“Of the many languages that have ever been spoken, only a few of them have been able to achieve global prominence, they have been important enough to become a global language,” Hidalgo told Serious Science.
The researchers began to form their Global Language Network by identifying sources of media that had been translated into multiple languages. This included analyzing data from books, Wikipedia, and Twitter. The data set for the books included 2.2 million volumes that represented over 1,000 languages. Books that were translated from one language into another were connected in their data map. Articles on Wikipedia that had been edited by humans, not bots, were analyzed to see if editors were writing in multiple languages. The Twitter data consisted of tweets sent by 17 million users, spanning 73 languages. If a Twitter user sent out tweets in multiple languages, say French and Italian, those two languages were connected.
The map shows what languages are connected to one another, with the thickest lines indicating the strongest links. An interactive version of this map is available on MIT’s website. Credit: S. Ronen et al., PNAS 2014
Ultimately, English turned out to be the largest hub for information to be translated from one language into another in all three data sets. Other languages including Russian, German, and Spanish also serve as hubs to other languages, but to a lesser extent compared to English.
Hidalgo pointed out that while over 50% of all communication on the internet is in English, that might not be a bias towards the language. If English is the prevailing language of the internet and the internet is the way that most people are communicating now, that speaks to the ability of English to connect people across all languages.
The ability to communicate with a wider number of people confers a certain amount of power, because of an ability to influence a greater number of people.

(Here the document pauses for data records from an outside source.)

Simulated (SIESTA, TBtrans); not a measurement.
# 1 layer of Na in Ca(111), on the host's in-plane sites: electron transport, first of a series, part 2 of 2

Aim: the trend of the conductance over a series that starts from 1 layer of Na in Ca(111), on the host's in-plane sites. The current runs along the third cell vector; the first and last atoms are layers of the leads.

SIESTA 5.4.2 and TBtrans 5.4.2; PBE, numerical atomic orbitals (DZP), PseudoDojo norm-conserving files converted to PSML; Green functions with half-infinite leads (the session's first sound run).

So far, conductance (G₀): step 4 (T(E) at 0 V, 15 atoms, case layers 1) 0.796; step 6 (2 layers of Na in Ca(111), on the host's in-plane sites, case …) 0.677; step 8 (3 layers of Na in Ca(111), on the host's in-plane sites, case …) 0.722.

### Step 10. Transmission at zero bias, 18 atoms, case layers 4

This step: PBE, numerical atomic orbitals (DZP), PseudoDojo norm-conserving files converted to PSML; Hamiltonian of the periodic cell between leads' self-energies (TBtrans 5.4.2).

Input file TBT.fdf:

“Basically, being born into highly connected language is a better predictor of whether that person is going to be important or not, than being born into language that is very populous, or that is spoken by people that are very wealthy,” Hidalgo continued. “[T]he centrality of a language in the global language network is a significantly strong predictor of whether that language produces a large number of successful people after controlling for their income and the population of the language.”